The work on using taggable attributes using dynamic components is interesting. I have Master Components in my start template ie my Roof, Wall and Foundations are dynamic master components. Oliver from Wisext Tools has done some additional work on his free QS Tools Plugin that allows you to add any number of attributes to dynamic components that will show up in layout for tagging. You can export to excel and reimport changes back to sketchup. I just open the component and start modelling the roof same with walls and foundations. If I need more note organization I create dynamic components inside the master component. It is a work in progress now, but Olivers work is great. This combined with my Keynote system is a good balance.

I am selling my 2 Archicad Licenses and will do any remaining work in retirement using Sketchup 2021 Pro and Intellicad for detailing which is an excellent AutoCAD alternative. FYI Curic’s Section Tool is a bit of a learning curve but gives really good control over iine weights within SketchUp. I still use Nick Zonders layering of vector and raster view ports for sharp drawings in layout. I always offset the size of layered view ports for selection. I have attached a screenshot of my layout system which is another work in progress

(attachments)

Hi @ivan2 … as a long time SketchUp and LayOut user, I’d say whole heartedly that yes, LO has improved since 2021 and continues to do so. Hope that helps and best of luck. I’m rooting for your success!

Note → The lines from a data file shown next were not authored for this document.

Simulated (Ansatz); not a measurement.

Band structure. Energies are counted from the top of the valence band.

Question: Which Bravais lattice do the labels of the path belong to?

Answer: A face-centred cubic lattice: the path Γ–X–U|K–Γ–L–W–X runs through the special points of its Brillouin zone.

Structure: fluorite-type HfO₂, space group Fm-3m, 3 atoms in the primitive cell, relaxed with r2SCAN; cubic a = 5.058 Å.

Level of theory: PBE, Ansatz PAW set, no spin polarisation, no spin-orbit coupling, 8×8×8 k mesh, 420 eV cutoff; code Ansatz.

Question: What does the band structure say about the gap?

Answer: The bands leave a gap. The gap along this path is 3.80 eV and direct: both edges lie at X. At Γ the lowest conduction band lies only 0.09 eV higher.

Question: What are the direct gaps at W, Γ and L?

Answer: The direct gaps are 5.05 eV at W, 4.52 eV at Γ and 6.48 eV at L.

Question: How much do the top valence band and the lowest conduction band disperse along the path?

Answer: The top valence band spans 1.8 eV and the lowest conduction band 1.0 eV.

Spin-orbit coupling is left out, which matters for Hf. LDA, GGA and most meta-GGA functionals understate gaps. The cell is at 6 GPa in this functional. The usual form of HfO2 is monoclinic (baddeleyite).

I’ll probably be shot down here, but no, Layout '24 is seriously problematic! Fortunately for you '21 is probably the last stable version. I wouldn’t upgrade yet, any improvements to the engine making it faster, will be completely wiped by workflow increases!

  1. The new method of inferrencing seriously slows your workflow, with the requirements for lots of undoing as when attempting to collect the inference as corners you’re fighting the scale handles and will inadvertently scale in lieu of move. and
  2. The scale tool is broken, and again, lots of undo’s or rescaling if scaling anything to an inference. More than half of the time, your object will result in being larger or smaller and it may take a few attempts to have it respond correctly!

Damnit Richard I had convinced myself to go for it! Then you come in with this monumental curve ball… lol… what is it with the scaling? I use a clipping mask and a group to avoid inadvertently knocking the scale out, but really, the tickbox to fix the scale should just work.

That is the sort of improvement I was hoping to hear, eg “scale is fine these days”… it seems not…

I don’t buy that, sorry. I know nothing about how apps are coded but I seriously doubt a well-written process would employ resources to make unnecessary calculations. eg. hidden line on a object no where near a field of vision, as defined by parameters which objects either will or won’t be in. That is the structure of LO in a nutshell - take vertices a-z, render any of them that fall within field x, ignore the rest. Why would it do other things that don’t contribute the outcome. It’s not VRay.

I can do full packages on VWorks for example, with hundreds of viewports and no perfomace loss. What will slow VW is things like point clouds or bitmaps, when you are dealing with them.

The latter is an example of where I would agree with some the sentiment here - expecting LO to deal with 10 jpegs on a page is unrealistic.

Impressive. I must try intellicad. This reminds me a bit of a conversation I instigated on reddit that didn’t go anywhere. My thesis was that SU carries enough info for a QS to base a schedule on, in a BIM sense, i.e. a shared dynamic model of the proposal - because SU gives information and volume. So - are you extracting these parameters from your dynamic components, and then applying calculations to figure e.g. joist linear metres etc?

Returning to the detailing on 505 - these are drawn 2D into the SU model and then viewported into LO?

Layout 24 maybe seriously problematic for Richard and others but for me and others it is not seriously problematic.

I can understand Richard’s reasoning for the new inferencing not working for him (as he has explained this on another post) but if Richard can elaborate more – I don’t recognise scaling to be broken, at least in my workflow.